I wasted at least a dozen people’s time this weekend discussing the bizarreness of this ad. So allow me to waste your time, too, won’t you?

Perhaps you’ve seen Budweiser’s latest ad campaign. In it, a man who appears to be a Bud employee schools various beer consumers on the finer points of Bud’s brewing process. “Lager Lessons” if you will. Which you will, since that’s what Bud is calling them.

I’m not sure who this ad campaign is intended to sway. Beer snobs will poke holes in their claims. You know, like how Bud brews their beer with rice, not because it adds any unique flavor, but because it’s stupid cheap.

Everyone else won’t give two doodies about their brewing process. Budweiser’s slogan should be, Hey, you’ve been drinkin’ it since high school–why stop now?

But there’s one ad in particular that has me scratchin’ me noggin. In it, we see two schlubs bring their beer purchases to a convenience store checkout. Their six pack holders have no names, but based on their color schemes, we’re meant to understand that they’re Miller Lite and Heineken.

The Loyal Bud Employee says, “Oh, it’s 3 o’clock. You know what 3 o’clock is, don’t you?” He then rattles of Bud’s impressive daily inspection process, which shames them into changing their beers for Bud. Because as well know, Budweiser is the only brewer who actually inspects their beer. Every other brewing company lets rats and dogs swim around in their vats.

But as the two schlubs leave the counter to exchange their choice of beer, the convenience store clerk/owner/whatever says “You’re veddy good!” (because of course the convenience store guy is Indian)

My question is, Why does the convenience store guy care what beer the schlubs buy? Maybe if they were going to buy smaller craft brews he’d care, since presumably he’d make less of a profit on those. Poor guy probably loses a couple cents every time he sells a sixer of Sierra Nevada.

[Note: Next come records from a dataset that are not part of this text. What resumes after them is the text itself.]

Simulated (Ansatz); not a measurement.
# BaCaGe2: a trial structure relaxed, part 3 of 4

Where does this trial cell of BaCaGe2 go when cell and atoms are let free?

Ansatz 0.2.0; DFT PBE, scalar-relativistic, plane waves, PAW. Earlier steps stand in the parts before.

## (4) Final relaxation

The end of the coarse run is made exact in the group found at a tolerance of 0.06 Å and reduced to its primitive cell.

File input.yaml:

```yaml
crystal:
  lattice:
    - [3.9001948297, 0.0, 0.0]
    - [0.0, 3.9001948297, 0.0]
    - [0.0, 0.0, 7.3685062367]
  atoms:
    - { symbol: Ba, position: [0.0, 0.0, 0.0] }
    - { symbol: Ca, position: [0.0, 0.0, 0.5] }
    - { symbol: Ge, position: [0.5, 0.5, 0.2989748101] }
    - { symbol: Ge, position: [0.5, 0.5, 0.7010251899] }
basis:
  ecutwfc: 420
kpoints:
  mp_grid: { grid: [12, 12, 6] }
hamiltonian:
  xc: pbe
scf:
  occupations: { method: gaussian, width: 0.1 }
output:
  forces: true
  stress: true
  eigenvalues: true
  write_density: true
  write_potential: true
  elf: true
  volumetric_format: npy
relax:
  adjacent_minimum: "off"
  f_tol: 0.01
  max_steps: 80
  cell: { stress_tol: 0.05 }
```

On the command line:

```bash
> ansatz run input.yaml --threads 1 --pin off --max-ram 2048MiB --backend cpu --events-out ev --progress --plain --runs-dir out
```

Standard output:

But since the schlubs originally intended to buy other Big-Ass Beers like Miller Lite, what’s the difference between that and Bud to this owner guy? It should mean pretty much the same amount of dough in his pocket, unless he owns stock in InBev.

It’s not even that horrible a commercial, particularly by Budweiser standards. I just don’t get it. Am I missing something? If so, please inform me, gentle reader.